Introducing Dr. Aboli Vavle (Finally)!

The team are wonderfully proud of Dr Aboli Vavle this week, on passing her viva.. here is her story..

I can’t believe I am writing this blog post. It still hasn’t sunk in to be very honest, but it gives me great pleasure to finally say that I’ve passed my PhD viva with some great comments from my examiners.  On 8th January 2023 at 1:30pm in the afternoon (not to forget in a freezing cold room), I was called in for my viva.  My examiners greeted me with a very warm smile and excitement. I walked in with confidence but was nervous at the same time. My external told me at the start of the viva that ‘Please relax and take your time to answer and if we’re asking follow up questions, we’re only asking them to understand a bit more from you’. That did calm me down a bit.

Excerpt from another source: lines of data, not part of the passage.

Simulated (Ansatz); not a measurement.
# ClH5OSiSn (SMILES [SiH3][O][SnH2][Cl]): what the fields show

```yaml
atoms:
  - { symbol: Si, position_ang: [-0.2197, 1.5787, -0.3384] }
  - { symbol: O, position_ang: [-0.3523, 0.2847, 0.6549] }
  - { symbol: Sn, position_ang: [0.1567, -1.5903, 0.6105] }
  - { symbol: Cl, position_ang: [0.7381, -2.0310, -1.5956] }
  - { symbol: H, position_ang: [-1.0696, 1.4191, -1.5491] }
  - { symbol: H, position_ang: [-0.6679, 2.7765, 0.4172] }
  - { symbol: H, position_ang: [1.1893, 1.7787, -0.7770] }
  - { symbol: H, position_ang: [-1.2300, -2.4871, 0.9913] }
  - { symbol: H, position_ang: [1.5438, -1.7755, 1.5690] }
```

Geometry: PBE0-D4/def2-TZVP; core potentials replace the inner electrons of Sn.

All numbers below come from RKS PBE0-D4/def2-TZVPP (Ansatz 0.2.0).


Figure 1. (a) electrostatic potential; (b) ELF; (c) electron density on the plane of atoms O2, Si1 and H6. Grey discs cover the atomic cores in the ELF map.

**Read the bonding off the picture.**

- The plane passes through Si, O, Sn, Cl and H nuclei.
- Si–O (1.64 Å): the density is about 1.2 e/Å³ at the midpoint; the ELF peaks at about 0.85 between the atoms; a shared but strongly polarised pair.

And so it began! I was asked so many chemistry questions regarding the structures and bonds and formulas. I tried to answer them to my best ability. Anything that I was not sure of, I was being 100% honest and was calmly letting them know and both my examiners were very kind and helpful in making me understand anything that I wasn’t sure of. By 3:30pm, we were only on 90/228 pages. I remember walking out to stretch my legs and thinking, we haven’t even got to my actual results yet and that got me a bit more nervous. But I calmed myself down and reassured myself that it is my work and all I need to do is answer to my best potential. I went back in and we started the viva again and this time I was a bit more confident in answering as the questions were more related to my actual samples. Funny thing is I didn’t get asked many questions about my actual work, because when reading the thesis the examiners said that they themselves could see how novel the work was. My external examiner asked me, ‘Do I like underselling my work?’. I nervously laughed and he continued ‘it’s done with such precision especially the chromatograms. You need to highlight it a bit more’ and that made me very happy. My internal examiner also said that they found the tables of all the case studies very helpful and that made me even happier. Around 5:20pm, the viva was concluded and I was asked to wait outside.

Those 10 minutes were the hardest 10 minutes of my entire life. I was called in by the chair and I sat down. The external examiner said ‘We have decided to pass you. Congratulations Doctor’. As soon as I heard that, I had tears rolling down my cheeks, I said ‘Thank you’ in a squeaky voice and I apologised and they said ‘you don’t need to because we understand what a PhD student goes through’. They said they enjoyed reading my work and that was the reason they kept asking me questions for 4 hours! They also said that my thesis was very easy to read and follow. I thanked them for taking time to read my thesis and their valuable feedback. We showed the examiners around the NHC labs and I thanked them once again for the day. Also, just want to take a moment here to thank Dr. Gillian Taylor, my Director of Studies and Dr. Caroline Orr, my supervisor because I don’t think I would have been able to do any of this without their help and support.

Back to Newcastle around 7:30pm, all I wanted to do was to hug my husband (who now has to call me Dr. Wife), have a glass of chilled Cuba Libre, eat some Poutine and go to bed. It was a very tiring but a wonderful day that I will remember for the rest of my life.